Summary

Large-Scale Machine Learning with Stochastic Gradient Descent, Bottou; 2010 - Summary

author:	zayne-sprague
score:	7 / 10

Main Idea

Stochastic Gradient Decent, although slower than Gradient Decent in optimization, it is able to reach a predefined expected risk in less time, making it better for large scale machine learning problems.

Gradient Decent vs Stochastic Gradient Decent

Gradient Decent will run the entire training data set before updating the weights.

Stochastic Gradient Decent will update the weights per randomly sampled training example.

How is it realized

How Stochastic Gradient Decent (SGD) works is fairly similar to Gradient Decent (it’s actually simpler)

Given a training set pair \(x\) and \(y\), and a parameterized function \(f_{w}(x)\) where \(w\) is the weights of the parameterized function, we can create a loss function \(l(f_{w}(x), y)\) that compares how costly our prediction was from the correct output.
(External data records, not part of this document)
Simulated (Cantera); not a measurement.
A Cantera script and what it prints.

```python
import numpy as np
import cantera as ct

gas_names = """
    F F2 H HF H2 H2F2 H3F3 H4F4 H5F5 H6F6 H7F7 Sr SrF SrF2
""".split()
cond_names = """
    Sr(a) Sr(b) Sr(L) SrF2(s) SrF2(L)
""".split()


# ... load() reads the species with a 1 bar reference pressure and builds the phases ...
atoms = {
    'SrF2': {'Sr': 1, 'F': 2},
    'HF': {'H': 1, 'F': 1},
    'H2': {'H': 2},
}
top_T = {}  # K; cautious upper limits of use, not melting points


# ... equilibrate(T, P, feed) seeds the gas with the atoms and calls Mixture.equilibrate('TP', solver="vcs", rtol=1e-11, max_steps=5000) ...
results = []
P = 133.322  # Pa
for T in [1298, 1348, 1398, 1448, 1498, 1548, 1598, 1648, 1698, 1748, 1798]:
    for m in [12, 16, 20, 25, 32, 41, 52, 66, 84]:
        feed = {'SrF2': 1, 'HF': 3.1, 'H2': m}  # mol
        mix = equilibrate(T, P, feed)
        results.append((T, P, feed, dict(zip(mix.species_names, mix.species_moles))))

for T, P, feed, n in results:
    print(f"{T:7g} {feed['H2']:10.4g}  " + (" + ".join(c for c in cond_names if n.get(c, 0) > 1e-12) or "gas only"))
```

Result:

This loss function can be represented as \(Q(z_{i}, w_{t})\) where \(z_{i}\) is the ith training pair, and \(w_{t}\) are the weights at timestep \(t\).

SGD says that you can update the weights of the function using a single training pair producing

\[w_{t+1} = w_{t} - \gamma_{t} \nabla_{w}Q(z_{i},w_{t})\]

effectively allowing us to optimize our weights a single randomly sampled training example at a time

What are Risks?

Ultimately, we want to minimize loss.

Ideally this loss would be some measure of accuracy over the entire unknown distribution \(dP(z)\)

If we could do this, we end up with Expected Risk

\[E(f) = \int l(f(x), y)dP(z)\]

However, we often do not know the entire distribution, we only have a subset of examples, our Training Set.

Minimizing loss over a Training Set is the Empirical Risk

\[E_{n}(f) = \frac{1}{n}\sum^{n}_{i=1}l(f(x_{i}), y_{i})\]

The hope is that the Empirical Risk is a good approximation of the Expected Risk and thus reducing loss in the Empirical should give a reduction in loss on the Expected.

How does Gradient Decent and Stochastic Gradient Decent work with Risks?

Gradient Decent is able to reach the Empirical Optimum under sufficient assumptions on the learning rate, optimization, etc.

SGD needs the same assumptions as Gradient Decent, but also needs decaying learning rates to cope with the noise in the gradient approximations.

Because of these assumptions and the noise SGD makes, it can take longer for SGD to reach the Empirical Optimum.

So… Why use SGD?

When tasks are sufficiently large and computationally bound its usually better to get within some threshold of the Empirical Optimum

\[E_{n}(\tilde{f}_{n}) < E_{n}(f_{n}) + p\]

(where \(p\) is the extra risk you are willing to accept to decrease training time)

Now we have set a predefined accuracy that we want our algorithm to reach, the error between our predefined accuracy and the best possible accuracy we could ever get is called Excess Error

\[\mathcal{E} = \mathbb{E} [E(\tilde{f}_{n}) - E(f^{*})]\]

The authors found that SGD is quicker to reach a predefined Excess Error

With sufficient training samples, you can model the Expected Risk (the actual distribution) more accurately, and be able to approach some predefined value of Expected Risk quicker with SGD than GD can.

Does 2nd Order Stochastic Gradient Decent (2SGD) have any benefits?

\[w_{t+1} = w_{t} - \Gamma_{t}\frac{1}{n}\sum^{n}_{i=1}\nabla_{w}Q(z_{i},w_{t})\]

The only difference between SGD is \(\Gamma_{t}\) which approaches the inverse of the Hessian of the cost (and is very expensive)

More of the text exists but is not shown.